On 2024/3/18 20:39, Ojaswin Mujoo wrote:
On Thu, Mar 14, 2024 at 10:09:01PM +0800, Baokun Li wrote:
--- a/fs/ext4/mballoc.c +++ b/fs/ext4/mballoc.c @@ -831,6 +831,8 @@ static int mb_avg_fragment_size_order(struct super_block *sb, ext4_grpblk_t len) return 0; if (order == MB_NUM_ORDERS(sb)) order--;
- if (WARN_ON_ONCE(order > MB_NUM_ORDERS(sb)))
- order = MB_NUM_ORDERS(sb) - 1;
Hey Baokun,
Hi Ojaswin,
Thanks for fixing this. This patch looks good to me, feel free to add:
Reviewed-by: Ojaswin Mujoo ojaswin@linux.ibm.com
Thanks for the review!
my comments after this are less about the patch and more about some thoughts on the working of average fragment lists.
So going through the v2 and this patch got me thinking about what really is going to happen when a user tries to allocate 32768 blocks which is also the maximum value we could have in say ac->ac_g_ex.fe_len.
When this happens, ext4_mb_regular_allocator() will directly set the criteria as CR_GOAL_LEN_FAST. Now, we'll follow:
ext4_mb_choose_next_group_goal_fast() for (i=mb_avg_fragment_size_order(); i < MB_NUM_ORDERS; i++) { .. }
Here, mb_avg_fragment_siz_order() will do something like:
order = fls(32768) - 2 = 14 ... if (order == MB_NUM_ORDERS(sb)) order--;
return order;
And we'll look in the fragment list[13] and since none of the groups there would have 32768 blocks free (since we dont track it here) we'll unnecessarily traverse the full list before falling to CR_BEST_AVAIL_LEN (this will become a noop due to the way order and min_order are calculated) and eventually to CR_GOAL_LEN_SLOW where we might get something or end up splitting.
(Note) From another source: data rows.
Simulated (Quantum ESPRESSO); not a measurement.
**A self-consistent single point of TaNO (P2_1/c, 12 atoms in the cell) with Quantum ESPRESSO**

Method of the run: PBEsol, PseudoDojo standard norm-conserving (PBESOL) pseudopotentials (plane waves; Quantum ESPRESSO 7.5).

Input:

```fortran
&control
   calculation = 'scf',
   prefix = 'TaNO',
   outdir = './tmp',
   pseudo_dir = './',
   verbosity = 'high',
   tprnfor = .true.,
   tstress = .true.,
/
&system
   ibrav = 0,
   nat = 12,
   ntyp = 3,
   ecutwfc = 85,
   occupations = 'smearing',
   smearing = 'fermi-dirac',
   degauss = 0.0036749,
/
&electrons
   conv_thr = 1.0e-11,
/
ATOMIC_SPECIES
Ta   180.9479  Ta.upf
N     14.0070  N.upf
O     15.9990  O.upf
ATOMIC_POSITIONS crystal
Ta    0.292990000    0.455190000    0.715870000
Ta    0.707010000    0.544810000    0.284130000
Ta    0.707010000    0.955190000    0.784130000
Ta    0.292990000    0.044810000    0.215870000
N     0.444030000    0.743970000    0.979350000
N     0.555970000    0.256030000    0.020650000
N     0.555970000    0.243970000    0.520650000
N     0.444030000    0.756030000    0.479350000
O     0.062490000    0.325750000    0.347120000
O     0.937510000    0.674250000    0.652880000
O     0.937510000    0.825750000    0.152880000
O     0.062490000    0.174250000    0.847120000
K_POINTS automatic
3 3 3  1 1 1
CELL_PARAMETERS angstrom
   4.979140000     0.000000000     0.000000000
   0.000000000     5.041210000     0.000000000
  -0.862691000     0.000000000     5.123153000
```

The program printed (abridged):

That's not quite right, in ext4_mb_choose_next_group_goal_fast() even though we're looking for the group with order 13, the group with 32768 free blocks is also in there. So after passing ext4_mb_good_group() in ext4_mb_find_good_group_avg_frag_lists(), we get a group with 32768 free blocks. And in ext4_mb_choose_next_group_best_avail() we were supposed to allocate blocks quickly by trim order, so it's necessary here too. So there are no unnecessary loops here.
But this will trigger the freshly added WARN_ON_ONCE, so in the new iteration I need to change it to:
if (WARN_ON_ONCE(order > MB_NUM_ORDERS(ac->ac_sb) + 1)) order = MB_NUM_ORDERS(ac->ac_sb) - 1;
In addition, when the block size is 4k, there are these limitations:
1) Limit the maximum size of the data allocation estimate to 8M in ext4_mb_normalize_request(). 2) #define MAX_WRITEPAGES_EXTENT_LEN 2048 3) #define DIO_MAX_BLOCKS 4096 4) Metadata is generally not allocated in many blocks at a time
So it seems that only group_prealloc will allocate more than 2048 blocks at a time.
And I've tried removing those 8M/2048/4096 limits before, but the performance of DIO write barely changed, and it doesn't look like the performance bottleneck is here in the number of blocks allocated at a time at the moment.
Thanks, Baokun
I think something more optimal would be to:
- Add another entry to average fragment lists for completely empty
groups. (As a sidenote i think we should use something like MB_NUM_FRAG_ORDER instead of MB_NUM_ORDERS in calculating limits related to average fragment lists since the NUM_ORDERS seems to be the buddy max order ie 8192 blocks only valid for CR_POWER2 and shouldn't really limit the fragment size lists)
- If we don't want to go with 1 (maybe there's some history for that),
then probably should exit early from CR_GOAL_LEN_FAST so that we don't iterate there.
Would like to hear your thoughts on it Baokun, Jan.